Similarly, in NPR's Talk of the Nation, September 23, 2003:
.. and sometimes it takes a 2-by-4 across the side of the head to get that message.
Since the invasion, Friedman has expressed alarm over the post-invasion conduct of the war by the George W. Bush administration. Nevertheless, until his piece dated August 4, 2006 (see below), his columns remained hopeful to the possibility of a positive conclusion to the Iraq conflict (although his optimism appeared to steadily diminish as the conflict continued). Friedman chided George W. Bush and Tony Blair for "hyping" the evidence, and stated plainly that converting Iraq to democracy "would be a huge undertaking, though, and maybe impossible, given Iraq's fractious history".
In January 2004, he participated in a forum on Slate.com called "Liberal Hawks Reconsider the Iraq War", in which he dismisses the justification for war based on Iraq's lack of compliance with the U.N. Resolutions:
The stated reason for the war was that Saddam Hussein had developed weapons of mass destruction that posed a long-term threat to America. I never bought this argument...

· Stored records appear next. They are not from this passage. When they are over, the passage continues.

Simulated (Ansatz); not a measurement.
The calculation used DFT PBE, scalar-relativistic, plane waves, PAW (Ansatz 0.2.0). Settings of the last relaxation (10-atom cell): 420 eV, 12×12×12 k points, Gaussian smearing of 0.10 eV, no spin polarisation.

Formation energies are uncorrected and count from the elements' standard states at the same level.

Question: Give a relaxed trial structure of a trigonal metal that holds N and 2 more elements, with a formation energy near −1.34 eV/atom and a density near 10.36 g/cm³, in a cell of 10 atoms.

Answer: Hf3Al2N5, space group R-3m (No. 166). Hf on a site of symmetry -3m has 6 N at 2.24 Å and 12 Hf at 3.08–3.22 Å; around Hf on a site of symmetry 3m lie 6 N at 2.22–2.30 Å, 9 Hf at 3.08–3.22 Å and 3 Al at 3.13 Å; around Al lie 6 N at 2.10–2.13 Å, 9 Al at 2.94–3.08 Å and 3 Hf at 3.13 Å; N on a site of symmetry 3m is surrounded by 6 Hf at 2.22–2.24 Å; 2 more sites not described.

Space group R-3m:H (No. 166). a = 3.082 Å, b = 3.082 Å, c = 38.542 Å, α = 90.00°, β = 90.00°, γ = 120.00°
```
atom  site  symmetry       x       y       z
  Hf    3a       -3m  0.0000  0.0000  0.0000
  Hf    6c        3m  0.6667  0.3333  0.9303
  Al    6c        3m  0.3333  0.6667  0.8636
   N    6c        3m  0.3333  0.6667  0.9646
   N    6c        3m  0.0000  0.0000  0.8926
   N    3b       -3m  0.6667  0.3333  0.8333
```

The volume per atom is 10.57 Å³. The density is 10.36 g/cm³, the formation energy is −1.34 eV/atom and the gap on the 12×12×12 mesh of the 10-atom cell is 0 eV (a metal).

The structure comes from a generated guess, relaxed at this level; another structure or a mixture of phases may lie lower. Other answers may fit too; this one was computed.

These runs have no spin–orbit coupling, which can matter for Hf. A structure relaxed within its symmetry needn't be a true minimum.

Friedman wrote that regime change was the proper justification for the war:
The right reason for this war, as I argued before it started, was to oust Saddam's regime and partner with the Iraqi people to try to implement the Arab Human Development report's prescriptions in the heart of the Arab world. That report said the Arab world is falling off the globe because of a lack of freedom, women's empowerment, and modern education. The right reason for this war was to partner with Arab moderates in a long-term strategy of dehumiliation and redignification.
If they the Sunnis won't come around, we should arm the Shiites and Kurds and leave the Sunnis of Iraq to reap the wind.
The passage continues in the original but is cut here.